Few U.S. elections were more contentious and controversial than the one in 1864. Looking back at more than 100 years of history since, it might be difficult to imagine any outcome other than Abraham Lincoln winning in a landslide election.

But it was the votes of U.S. troops that put Lincoln over the top and forever changed the way Americans at war vote in elections.

In 1864, the future of the presidency wasn't certain. Lincoln was facing a re-election battle that seemed as brutal as the Union victory at Antietam just two years earlier -- and he was facing the architect of that victory, Gen. George B. McClellan.

Meanwhile, many of Lincoln's policies were unpopular in the United States. Some Americans believed a negotiated peace was the best way to end the Civil War. Others scoffed at the Enrollment Act, the Civil War-era draft that not only conscripted American men but allowed rich men to pay someone to take their place in the service. Some were even outraged by Lincoln's Emancipation Proclamation of 1863, fearing that freeing slaves in rebel states would lead to universal emancipation.

While Lincoln exercised his power to prosecute the war, he also fought battles in the Republican Party to remove him as its chosen candidate. Those attempts, of course, failed, but it made the prospect of a general election defeat more real for the wartime president.

McClellan, who commanded the Union Army at the outset of the Civil War, declared his candidacy for president in 1864, running as a Democrat while on active duty. He was unhappy with how Lincoln and his Secretary of War Edwin Stanton were managing the fight. He had thoughts of his own about how to run the Army and the war it was fighting.

Secretary of War Edwin Stanton and Abraham Lincoln depicted at the signing of the Emancipation Proclamation. (Library of Congress)

Democrats, however, were willing to negotiate a peace with the Confederacy. The Republicans were ready to see the war through to the end. Meanwhile, many questioned why the U.S. would have an election at all. Lincoln made sure that a democratic election happened, even during wartime, whatever the cost -- even though he was sure he would lose.

McClellan was the front-runner from the moment he was nominated. Democrats labeled Lincoln a "widow-maker," and spread false information declaring the president was in favor of mixed-race marriages, among other political tricks. He and Stanton did what they could to keep Lincoln in the race.

From the start of Lincoln's administration, Stanton had not been a big fan of the president. He thought of Honest Abe as less of a statesman and more of a country bumpkin. But Lincoln admired Stanton and made him his war secretary. As the war dragged on, the two men began to work closely with one another, even if they didn't always see eye to eye.

One thing they did agree on was their mutual disdain for McClellan and the general's inactivity at the front. Stanton and Lincoln both believed he should be replaced, and he soon was.
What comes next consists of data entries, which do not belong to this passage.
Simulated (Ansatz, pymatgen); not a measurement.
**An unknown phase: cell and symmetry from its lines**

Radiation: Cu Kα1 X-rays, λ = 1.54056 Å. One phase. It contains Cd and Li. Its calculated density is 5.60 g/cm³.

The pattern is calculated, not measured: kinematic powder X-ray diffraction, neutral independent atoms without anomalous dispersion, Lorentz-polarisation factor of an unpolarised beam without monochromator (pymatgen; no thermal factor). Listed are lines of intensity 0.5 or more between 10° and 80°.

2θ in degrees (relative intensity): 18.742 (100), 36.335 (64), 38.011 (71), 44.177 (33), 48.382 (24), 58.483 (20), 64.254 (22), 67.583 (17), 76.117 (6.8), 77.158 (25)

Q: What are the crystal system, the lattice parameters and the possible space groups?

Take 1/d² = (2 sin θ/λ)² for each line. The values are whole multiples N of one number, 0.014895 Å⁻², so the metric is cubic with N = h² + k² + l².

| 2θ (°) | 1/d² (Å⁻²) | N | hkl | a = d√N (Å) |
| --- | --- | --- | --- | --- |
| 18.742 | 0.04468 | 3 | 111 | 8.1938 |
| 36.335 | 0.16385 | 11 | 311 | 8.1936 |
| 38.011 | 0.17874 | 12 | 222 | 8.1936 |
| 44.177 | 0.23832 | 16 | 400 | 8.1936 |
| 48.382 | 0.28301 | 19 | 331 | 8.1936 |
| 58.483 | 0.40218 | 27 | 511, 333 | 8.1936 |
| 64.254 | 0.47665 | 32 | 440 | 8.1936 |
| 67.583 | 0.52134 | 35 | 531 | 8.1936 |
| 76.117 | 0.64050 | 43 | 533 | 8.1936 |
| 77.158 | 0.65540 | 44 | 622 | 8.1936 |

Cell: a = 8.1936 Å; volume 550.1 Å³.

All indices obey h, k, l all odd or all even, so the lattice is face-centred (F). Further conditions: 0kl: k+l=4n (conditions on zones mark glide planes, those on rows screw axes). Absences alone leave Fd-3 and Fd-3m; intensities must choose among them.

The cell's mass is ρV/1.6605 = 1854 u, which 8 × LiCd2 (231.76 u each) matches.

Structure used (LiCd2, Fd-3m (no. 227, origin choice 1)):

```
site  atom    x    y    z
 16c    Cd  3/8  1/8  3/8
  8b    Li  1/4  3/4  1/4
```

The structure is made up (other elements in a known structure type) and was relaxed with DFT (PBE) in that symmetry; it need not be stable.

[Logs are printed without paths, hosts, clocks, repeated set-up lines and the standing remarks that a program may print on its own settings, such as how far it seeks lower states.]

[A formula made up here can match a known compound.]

It was Stanton's idea to create an absentee voting system. He agreed with Lincoln's principles that a democratic society fighting for its life should include all the legal voters who wished to vote. He instituted a system that was ultimately left up to the states to regulate but allowed soldiers deployed to the front lines to vote in their local, state and federal elections.

Deployed U.S. troops vote through mail-in ballots today. (U.S. Army)

Twenty-five states would change their laws to allow soldiers to vote while away, either at a field station in their military encampment or by mail. Everyone else had to be tethered to their local polling place. The abrupt change in voting laws created a maelstrom in the 1864 election. Suddenly, soldiers with experience could comment on the candidates' war performances.

Was Lincoln giving the troops everything they really needed to win the war? Was McClellan a dithering coward while commander of the Union Army? These kinds of statements gave rise to a number of legal challenges and lawsuits that disrupted elections all over the Union. For Lincoln, it was anything but a sure bet.

McClellan was widely expected to win the popular vote among the Army of the Potomac. He was, after all, their commanding general, and the men knew him well. With the Democratic Party's platform supporting a negotiated end to the war and Lincoln's Republican Party dedicated to the Confederacy's defeat, the vote within the Army could mean a choice between life or death for many soldiers.

And the summer of 1864 was a terrible time for the Union Army. Union forces were turned back at Lynchburg, Monocacy and at the Battle of the Crater. But August saw a turn in the tide for the Union's chances at victory and, along with it, Lincoln's re-election. Union forces won strategic victories at Mobile Bay, the Shenandoah Valley and Atlanta, striking killer blows to the South's supply system.

The Confederacy's only chance would be a negotiated peace with a McClellan victory. But even McClellan tossed out that part of the Democratic Party platform. It wasn't enough to win the election.

When November came, McClellan's Army vote didn't materialize. Lincoln won 78% of the military's vote and 55% of the popular vote. The former general won only three states -- Kentucky, Delaware and New Jersey, with an electoral college tally of 212-21 in Lincoln's favor. Lincoln even won areas of the Confederacy occupied by the Union Army that allowed citizens to vote.

It was a mandate from the Northern states, the only ones allowed to cast votes in the election. The Confederacy and the institution of slavery had to go. In January 1865, Congress passed the 13th Amendment, ending slavery.

Lincoln was inaugurated for his second term on March 4, 1865. Little more than a month later, the Union captured the Confederate capital of Richmond and accepted Gen. Robert E. Lee's surrender at Appomattox Court House.